Sarah Karollus 14 min read

The Athlete Who Never Peaked

Marcus had done everything right — or so he thought. Forty miles a week of running through the winter. Tempo sessions every Tuesday. Long runs on Saturday. He was fit, no question about it. But when his goal marathon arrived in April, his legs felt like concrete by mile eighteen. He finished twenty minutes slower than his training suggested he should.

The problem wasn’t effort. It wasn’t talent. It was architecture. Marcus had spent five months training at roughly the same intensity, the same volume, the same rhythm. He’d built a solid house of fitness, but without any structure — no foundation, no framing, no roof. Just bricks stacked in a pile.

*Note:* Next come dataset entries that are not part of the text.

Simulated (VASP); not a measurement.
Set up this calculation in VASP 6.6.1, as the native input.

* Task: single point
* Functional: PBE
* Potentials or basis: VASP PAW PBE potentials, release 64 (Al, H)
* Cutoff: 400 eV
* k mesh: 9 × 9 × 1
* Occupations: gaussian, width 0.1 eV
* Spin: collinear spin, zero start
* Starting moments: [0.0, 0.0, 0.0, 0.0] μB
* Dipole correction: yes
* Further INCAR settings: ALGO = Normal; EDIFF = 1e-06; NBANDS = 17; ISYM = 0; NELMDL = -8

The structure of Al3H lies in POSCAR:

This is the most common mistake intermediate and advanced athletes make: training hard without training smart. Periodization is the antidote. It’s the art and science of organizing training into purposeful phases that build on each other, so that when race day arrives, you’re not just fit — you’re sharp.

What Periodization Actually Means

At its core, periodization is the systematic planning of athletic training. Instead of doing roughly the same thing week after week, you divide your season into distinct phases — each with a specific physiological goal. Volume, intensity, and recovery shift deliberately across these phases, creating a wave of progressive overload followed by strategic rest.

The concept isn’t new. Soviet sport scientist Lev Matveyev formalized the classical model in the 1960s, observing that athletes who varied their training systematically outperformed those who trained monotonously. His model proposed a single peak: start with high volume and low intensity, then gradually invert the ratio as competition approaches.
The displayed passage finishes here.